5.1, Part 2: Adjacency Matrices - EECS 245 Course Notes

The Game¶

That sounds abstract – what is a system, and what is long-term behavior? Let’s illustrate with an example. “The Game” refers to the annual football game between Michigan and Ohio State. Let’s suppose that:

If Michigan wins in year $k$ , there’s an 80% chance we win again in year $k+1$ , and a 20% chance that Ohio State wins in year $k+1$ .
If Ohio State wins in year $k$ , there’s a 70% chance they win again in year $k+1$ , and a 30% chance that Michigan wins in year $k+1$ .

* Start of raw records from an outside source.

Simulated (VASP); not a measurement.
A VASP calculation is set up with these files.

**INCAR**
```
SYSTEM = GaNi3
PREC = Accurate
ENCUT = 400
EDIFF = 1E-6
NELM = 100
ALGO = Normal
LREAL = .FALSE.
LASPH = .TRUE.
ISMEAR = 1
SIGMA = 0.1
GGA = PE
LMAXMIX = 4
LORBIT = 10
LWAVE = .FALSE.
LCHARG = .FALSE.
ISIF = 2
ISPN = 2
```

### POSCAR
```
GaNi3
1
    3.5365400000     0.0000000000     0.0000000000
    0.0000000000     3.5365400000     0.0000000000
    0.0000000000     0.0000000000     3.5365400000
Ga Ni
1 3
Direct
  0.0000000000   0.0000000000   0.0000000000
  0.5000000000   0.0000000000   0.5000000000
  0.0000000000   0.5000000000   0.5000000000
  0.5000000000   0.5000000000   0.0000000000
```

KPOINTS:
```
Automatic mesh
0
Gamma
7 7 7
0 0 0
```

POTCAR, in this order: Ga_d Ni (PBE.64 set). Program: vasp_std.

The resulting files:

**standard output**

Question: In the long-run, what percentage of the time does Michigan win? Perhaps a more approachable way of phrasing this is, what is the (unconditional) probability that Michigan wins a particular game?

This system is an example of a Markov chain, in which the probabilities of transitioning between states don’t change over time. Here, a “state” is the outcome of the game in a particular year. The probabilities described above are fixed: the chance Michigan wins in year 100 given they won in year 99 is 80%, and the chance they win in year 55555 given they won in year 55554 is also 80%.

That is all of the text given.